Hear hear! This phenomenon both of "skimming" (in the old days we called it "speed reading"), and the use of "the least cognitively challenged sources" is something that many teachers who are regular readers here have brought to my attention, particularly those who deal directly with literature or language courses; students not only cannot read well, but those who can, show little inclination or ability to read slowly and ponder deeply and critically.

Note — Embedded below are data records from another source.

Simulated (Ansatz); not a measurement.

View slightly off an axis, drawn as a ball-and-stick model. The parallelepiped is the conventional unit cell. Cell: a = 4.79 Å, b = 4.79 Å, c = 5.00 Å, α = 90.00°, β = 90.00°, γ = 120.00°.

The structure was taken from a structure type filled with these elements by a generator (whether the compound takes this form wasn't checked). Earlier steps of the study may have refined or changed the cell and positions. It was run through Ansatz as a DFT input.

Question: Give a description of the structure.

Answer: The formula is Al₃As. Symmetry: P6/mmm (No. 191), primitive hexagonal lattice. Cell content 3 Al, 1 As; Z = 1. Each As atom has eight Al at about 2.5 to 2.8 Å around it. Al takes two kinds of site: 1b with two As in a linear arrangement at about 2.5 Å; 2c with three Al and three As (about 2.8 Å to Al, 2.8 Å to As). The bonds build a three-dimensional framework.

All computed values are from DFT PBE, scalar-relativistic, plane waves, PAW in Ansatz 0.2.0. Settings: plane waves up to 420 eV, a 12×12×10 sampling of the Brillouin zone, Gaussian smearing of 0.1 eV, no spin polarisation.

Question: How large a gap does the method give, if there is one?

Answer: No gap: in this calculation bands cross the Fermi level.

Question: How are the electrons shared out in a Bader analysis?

And part of it is the result of reading via the digital technology rather than the old analog technology (books). There's another consequence I've blogged about before, but it's worth mentioning again. This is the phenomenon that has grown to become an implicit assumption of our digital "culture", and that is, all information is on the internet, and the way to find it is the search engine (which puts one at the mercy, as the political news has shown lately, of those designing the search engine algorithms). But not all information is on the internet, and this is particularly true of the nooks and crannies of "old" information, the wayward scholarly tome or medieval text. People no longer know how to use catalogs in libraries, some of which are not even fully on a digital platform (think of the large copyright libraries, the Library of Congress, the Oxford Bodleian, the British Library). Most of what I have researched for my own books, for example, are from books not available in any digitized format at all. Nor did I learn about some sources through "internet searches" but by reading the bibliographies from other books.

So what has all of this to do with today's high octane (and Orwellian) speculation?

Simply this: if one wanted to manipulate any given collective societal mind, then one surefire technique would be to introduce a technology that induces "speed reading" or "skimming", and not deep slow critical reading. One cannot "speed read" or "skim" Shakespeare any more than one can "fast forward" through a piece of music by JS Bach and gain any deep understanding of either. Those works are meant to affect - there's that word again! - not just the conscious critical mind but the "under mind" in a deep, and deeply philosophical way; they're designed to integrate and stimulate active intellectual and passionate involvement. It's the attention to detail and critical thinking about it that drives the critical mind. But if one wants to socially engineer a compliant population, then, yes, skimming is the way to go, and reading only on digital platforms, which can adjust both the flow and content of information, is also the way to go.

Which brings me to the core of my Orwellian High Octane Speculation of the day, for I can indeed imagine a world in which the sources of one's information will be criminalized, much like listening to the BBC in Europe during the Nazi occupation was a criminal act.  I can indeed easily imagine a world where sitting on a beach and reading a book or a magazine, rather than an ipad, could be a criminal act. I'm as much a user of the internet as anyone else, but when it comes to detailed information or presentation of an argument on a topic, hard copy books, for me, are still the way to go. And I can easily imagine a world where the old analog technology - the library - is the protected preserve of the rich and powerful, who alone have access.

See you on the flip side...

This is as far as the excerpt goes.